Scoping the Required Correction
Once an error has been identified, the correction needs to be scoped. This includes: which tables are affected by the error, which catalognumbers, etc. Please use the DB Fix Issue
GitLab template.
Here is the template for reference:
# **DB Fix Issue**
__This issue title should include schema name, year of record affected__
- eg "HFX 2020 receiver lat/long change"
__add DB fix label to issue__
## Related gitlab issue:
- eg #1234, [paste link to issue]
## Schema:
- eg HFX
## DB table name:
- eg HFX.moorings
### information needed for each record that needs fixing (repeat for each catalog number):
1. unique identifier:
1. original value:
1. new value:
- [ ] NAME - label issue `db fix`
- [ ] NAME - tag OTNDC staff for assistance with request (@diniangela etc)
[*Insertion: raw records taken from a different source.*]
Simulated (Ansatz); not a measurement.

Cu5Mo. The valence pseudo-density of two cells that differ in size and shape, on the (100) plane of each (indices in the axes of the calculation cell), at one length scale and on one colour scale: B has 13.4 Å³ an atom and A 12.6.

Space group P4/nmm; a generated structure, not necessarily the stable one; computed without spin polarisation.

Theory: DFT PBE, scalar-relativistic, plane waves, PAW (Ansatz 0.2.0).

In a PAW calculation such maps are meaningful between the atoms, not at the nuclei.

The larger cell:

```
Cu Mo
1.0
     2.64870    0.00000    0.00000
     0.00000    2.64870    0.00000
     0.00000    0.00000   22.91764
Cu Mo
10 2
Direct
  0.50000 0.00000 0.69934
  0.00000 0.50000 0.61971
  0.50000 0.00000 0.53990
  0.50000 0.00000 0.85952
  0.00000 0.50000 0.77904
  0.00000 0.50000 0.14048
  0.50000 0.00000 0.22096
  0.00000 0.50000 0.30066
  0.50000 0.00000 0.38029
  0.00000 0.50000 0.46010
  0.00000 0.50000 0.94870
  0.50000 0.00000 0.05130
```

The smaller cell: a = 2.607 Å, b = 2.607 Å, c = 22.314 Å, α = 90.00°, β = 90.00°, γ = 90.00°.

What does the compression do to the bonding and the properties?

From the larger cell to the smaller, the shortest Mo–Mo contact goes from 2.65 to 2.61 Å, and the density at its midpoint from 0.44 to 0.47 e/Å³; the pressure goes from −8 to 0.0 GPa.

Once fully scoped, you may assign the Issue to OTN Staff to complete the correction. If it is a simple process, they may provide instructions to the Node Manager to complete. Do not attempt to correct the issue yourself without consultation with OTN.
Database Fix Notebooks
Currently, the OTN Database Team is working on a suite of notebooks for fixing common issues found in the database. These are the tools that the OTN Team will be using to correct the identified errors, if the tool to do so already exists.
These notebooks are beyond the scope of the current training but eventually Data Managers who wish to learn more will be able to take further training. In the meantime, if you see notes in the notebooks such as “Use the DB Fix notebook called XXXX to correct this error”, please create a DB Fix Issue
ticket and pass it off to OTN.
Key Points
OTN is developing tools to support this.